Cube A has a side length of 4 centimeters (cm). Cube B has a surface area of 54 cm². What...
GMAT Geometry & Trigonometry : (Geo_Trig) Questions
Cube A has a side length of \(4\) centimeters (cm). Cube B has a surface area of \(54\) cm². What is the total surface area, in cm², of cubes A and B?
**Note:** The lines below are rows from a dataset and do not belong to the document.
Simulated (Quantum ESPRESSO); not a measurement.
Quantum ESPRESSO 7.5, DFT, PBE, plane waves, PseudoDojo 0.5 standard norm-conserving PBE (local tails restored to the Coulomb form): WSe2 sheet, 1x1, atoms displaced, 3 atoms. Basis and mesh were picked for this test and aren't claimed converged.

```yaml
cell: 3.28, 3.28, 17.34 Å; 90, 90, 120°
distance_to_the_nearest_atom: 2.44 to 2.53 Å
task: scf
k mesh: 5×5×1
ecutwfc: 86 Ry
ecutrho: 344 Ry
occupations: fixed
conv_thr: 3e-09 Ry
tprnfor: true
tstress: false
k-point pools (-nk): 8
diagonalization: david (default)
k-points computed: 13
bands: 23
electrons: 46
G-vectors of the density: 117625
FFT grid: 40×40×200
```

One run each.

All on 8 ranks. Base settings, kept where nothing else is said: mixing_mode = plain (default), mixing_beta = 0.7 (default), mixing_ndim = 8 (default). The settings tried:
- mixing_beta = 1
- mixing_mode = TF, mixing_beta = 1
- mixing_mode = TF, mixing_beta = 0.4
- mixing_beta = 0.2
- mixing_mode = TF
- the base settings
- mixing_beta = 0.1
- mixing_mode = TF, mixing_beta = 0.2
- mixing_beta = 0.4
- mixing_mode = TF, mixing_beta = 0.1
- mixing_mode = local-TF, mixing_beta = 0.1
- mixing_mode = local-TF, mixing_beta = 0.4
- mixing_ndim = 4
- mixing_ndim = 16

1. TRANSLATE the problem information
- Given information:
- Cube A: side length = 4 cm
- Cube B: surface area = 54 cm²
- Need: total surface area of both cubes
- What this tells us: We have different types of information for each cube and need to find a sum.
2. INFER the approach
- For Cube A: We have the side length, so we need to calculate surface area using the formula
- For Cube B: Surface area is already given - no calculation needed
- Strategy: Find Cube A's surface area, then add both surface areas
3. SIMPLIFY to find Cube A's surface area
- Apply the formula: \(\mathrm{SA} = 6\mathrm{s}^2\)
- \(\mathrm{SA}_\mathrm{A} = 6 \times (4)^2\)
\(= 6 \times 16\)
\(= 96 \text{ cm}^2\)
4. Add both surface areas
- Total \(\mathrm{SA} = \mathrm{SA}_\mathrm{A} + \mathrm{SA}_\mathrm{B}\)
\(= 96 + 54\)
\(= 150 \text{ cm}^2\)
Answer: D (150)
Why Students Usually Falter on This Problem
Most Common Error Path:
Missing conceptual knowledge: Doesn't remember the cube surface area formula \(\mathrm{SA} = 6\mathrm{s}^2\)
Without this formula, students cannot calculate Cube A's surface area. They might guess that surface area equals \(4 \times 4 = 16 \text{ cm}^2\) (confusing with area of one face), leading to a total of \(16 + 54 = 70 \text{ cm}^2\). Since 70 isn't an answer choice, this leads to confusion and guessing.
Second Most Common Error:
Weak INFER skill: Unnecessarily trying to find Cube B's side length first
Students might think they need to find Cube B's side length by solving \(54 = 6\mathrm{s}^2\), getting \(\mathrm{s} = 3 \text{ cm}\), then recalculating the surface area. This wastes time and creates opportunities for arithmetic errors, potentially leading them to select Choice A (78) if they make calculation mistakes along the way.
The Bottom Line:
This problem tests whether students can work efficiently with given information - using what's provided directly rather than over-complicating the solution.